Wikipedia API with Python

Share this post

In this tutorial, we will use Python to extract data from the Wikipedia API.

You will learn how to interact with the API using Python and Requests without installing Wikipedia wrappers.

  • Get abstract from Wikipedia page
  • Make a search with the Wikipedia API
  • Extract the entire text content from a Wikipedia page
  • Find all links on the page
  • Get all links in the Wikipedia sidebar and infobox
  • Read the entities on Wikipedia

What is the Wikipedia API?

The Wikipedia API (official documentation) is supported by the MediaWiki’s API and provide access to Wikipedia and other MediaWiki data without interacting with the user interface.


Subscribe to my Newsletter


Getting Started

For this tutorial, you will need to install Python and install the requests package.

Alternatively, you may want to experiment with Wikipedia API sandbox that provides a UI to send requests to the API.

Wikipedia Actions

In this article, we will look at two of the possible actions of the API:

  • query: allows to fetch information about a wiki and the data stored in it.
  • parse: allows to parse the actual HTML of the page. This will be useful to workaround some of the pitfalls of the query action.
You Might Also Like  Request Access to the AdWords API (Simple Guide)

Structure of the Wikipedia API endpoint

All MediaWiki APIs follow the same endpoint pattern:

https://www.example.org/w/api.php

To which parameters are added to define what to extract.

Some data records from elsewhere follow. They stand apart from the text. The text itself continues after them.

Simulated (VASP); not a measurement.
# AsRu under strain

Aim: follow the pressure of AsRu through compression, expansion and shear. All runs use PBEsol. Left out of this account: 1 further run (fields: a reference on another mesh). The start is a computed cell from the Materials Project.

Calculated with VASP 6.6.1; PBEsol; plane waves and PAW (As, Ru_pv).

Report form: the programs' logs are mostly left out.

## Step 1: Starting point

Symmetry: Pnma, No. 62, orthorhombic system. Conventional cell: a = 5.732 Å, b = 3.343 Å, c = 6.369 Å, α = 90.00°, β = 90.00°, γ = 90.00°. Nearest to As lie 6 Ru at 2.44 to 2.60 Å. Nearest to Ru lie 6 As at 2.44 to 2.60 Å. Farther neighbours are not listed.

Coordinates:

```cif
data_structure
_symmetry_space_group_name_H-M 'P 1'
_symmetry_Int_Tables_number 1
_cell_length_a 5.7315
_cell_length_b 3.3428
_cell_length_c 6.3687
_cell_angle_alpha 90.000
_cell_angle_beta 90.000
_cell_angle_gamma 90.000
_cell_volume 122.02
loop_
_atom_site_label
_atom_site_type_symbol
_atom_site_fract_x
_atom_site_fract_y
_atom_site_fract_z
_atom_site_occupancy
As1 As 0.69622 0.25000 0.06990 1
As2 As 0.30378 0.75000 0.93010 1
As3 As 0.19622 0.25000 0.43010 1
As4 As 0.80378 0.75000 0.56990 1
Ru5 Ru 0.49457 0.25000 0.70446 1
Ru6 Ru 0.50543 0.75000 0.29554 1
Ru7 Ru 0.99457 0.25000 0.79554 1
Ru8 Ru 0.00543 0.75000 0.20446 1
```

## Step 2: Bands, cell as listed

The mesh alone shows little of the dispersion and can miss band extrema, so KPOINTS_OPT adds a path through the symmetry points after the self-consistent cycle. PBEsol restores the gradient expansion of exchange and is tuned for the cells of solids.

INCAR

How to make a request to the Wikipedia API?

To call the Wikipedia API, append the needed parameters to the endpoint, just like the example below:

https://en.wikipedia.org/w/api.php?action=query &format=json&titles=Python_%28programming_language%29&prop=extracts

Then parse the response.

Get abstract from Wikipedia Page

To get the abstract from a Wikipedia page, use the action parameter along with the titles, the prop=extracts, exintro and explaintext parameters.

The format parameter lets you define the output format of the data, in this case json.

import requests

subject = 'Python (programming language)'
url = 'https://en.wikipedia.org/w/api.php'
params = {
        'action': 'query',
        'format': 'json',
        'titles': subject,
        'prop': 'extracts',
        'exintro': True,
        'explaintext': True,
    }

response = requests.get(url, params=params)
data = response.json()

page = next(iter(data['query']['pages'].values()))
print(page['extract'][:73])

Here is the result.

Python is an interpreted high-level general-purpose programming language.

Make a search with the Wikipedia API

When you need to search Wikipedia articles for a specific term, use the srsearch parameter.

import requests

query = 'python'

url = 'https://en.wikipedia.org/w/api.php'
params = {
            'action':'query',
            'format':'json',
            'list':'search',
            'utf8':1,
            'srsearch':query
        }

data = requests.get(url, params=params).json()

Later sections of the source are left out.